In this section general model results, along with some model sensitivity tests, are presented. The behavior of the wind speed profiles from Eq. (25) and the numerical solution of (4) and (20), corresponding to the linearly varying with height eddy viscosity Kml and the turbulent kinetic energy (TKE)-dependent eddy viscosity Kmb, respectively, are investigated. The input parameters to the model are an upward-directed constant momentum flux τtot = −10−2 m2 s−2, a wave damping parameter β = −5 × 10−5 s−1, and a constant roughness length z0 = 10−5 m. We stress that these values have been chosen only to demonstrate the overall behavior. Realistic values will be discussed in more detail later. The monochromatic wave field is assumed to have a wave amplitude a = 1 m and a wavenumber k = 0.1 m−1, corresponding to a wave phase speed c = 9.9 m s−1, wave period T ≈ 6.3 s, and wavelength L ≈ 63 m.

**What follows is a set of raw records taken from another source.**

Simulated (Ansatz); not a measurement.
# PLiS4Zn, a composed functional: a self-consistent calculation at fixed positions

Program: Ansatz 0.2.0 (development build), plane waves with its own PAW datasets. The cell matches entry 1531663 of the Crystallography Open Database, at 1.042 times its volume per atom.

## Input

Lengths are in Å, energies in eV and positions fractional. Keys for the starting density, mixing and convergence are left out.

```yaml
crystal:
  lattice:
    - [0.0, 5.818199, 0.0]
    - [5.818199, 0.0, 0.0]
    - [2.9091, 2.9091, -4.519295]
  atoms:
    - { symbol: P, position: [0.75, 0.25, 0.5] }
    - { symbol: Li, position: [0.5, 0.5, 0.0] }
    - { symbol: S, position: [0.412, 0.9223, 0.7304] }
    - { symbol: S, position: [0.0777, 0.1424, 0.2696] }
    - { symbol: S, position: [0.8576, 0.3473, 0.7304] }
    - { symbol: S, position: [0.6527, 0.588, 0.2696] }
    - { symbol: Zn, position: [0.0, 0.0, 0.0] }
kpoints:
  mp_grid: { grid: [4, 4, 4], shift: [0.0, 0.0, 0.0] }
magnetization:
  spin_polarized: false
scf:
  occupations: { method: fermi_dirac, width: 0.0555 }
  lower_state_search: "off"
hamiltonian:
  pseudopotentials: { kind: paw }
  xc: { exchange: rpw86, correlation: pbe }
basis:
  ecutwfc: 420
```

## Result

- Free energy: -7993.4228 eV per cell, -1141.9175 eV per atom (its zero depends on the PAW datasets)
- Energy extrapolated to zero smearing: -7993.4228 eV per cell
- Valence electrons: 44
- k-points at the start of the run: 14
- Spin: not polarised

The two wind speed profiles, corresponding to the two eddy viscosity formulations, are shown in Fig. 2. Note that in most of the figures presented here, the x axis starts below zero to highlight gradients close to the surface. Additional thin lines have been added to the figures to mark zero. A distinctive wave-induced low-level wind jet (or wind maximum) in the surface MABL, for both eddy viscosities, can be seen in Fig. 2a. The wind profile calculated using the Kml eddy viscosity (dashed line) has a more pronounced bulge and a higher wind speed at the wind maximum (jet strength) compared with the profile evaluated with the Kmb eddy viscosity (dotted–dashed line). The heights of the wind maxima are the same for both cases (z ≈ 3 m). The wind speeds at the jet are 3.6 and 2.5 m s−1 for the Kml and Kmb eddy viscosities, respectively. Figure 2b shows the two wind speed profiles for the entire MABL, normalized by the background flow UB. The height of the boundary layer is assumed to be 200 m, and the background flow is the wind speed at that height. The wave-induced wind speed departures from UB at low levels can be seen for both eddy viscosity formulations. Above the jet the wind speed reduces smoothly to the background flow in both profiles. This feature is in qualitative agreement with the LES predictions from Sullivan et al. (2008).

Fig. 2.

(a) Wind speed profiles for both eddy viscosity formulations, Kml (dashed) and Kmb (dotted–dashed), at the surface MABL. The triangle and the diamond represent the wind speed maxima for the Kml and Kmb eddy viscosities, respectively. (b) Normalized wind speed profiles for both eddy viscosity formulations, with the boundary layer depth being 200 m. The thin horizontal line represents the x axis.

Fig. 2.

(a) Wind speed profiles for both eddy viscosity formulations, Kml (dashed) and Kmb (dotted–dashed), at the surface MABL. The triangle and the diamond represent the wind speed maxima for the Kml and Kmb eddy viscosities, respectively. (b) Normalized wind speed profiles for both eddy viscosity formulations, with the boundary layer depth being 200 m. The thin horizontal line represents the x axis.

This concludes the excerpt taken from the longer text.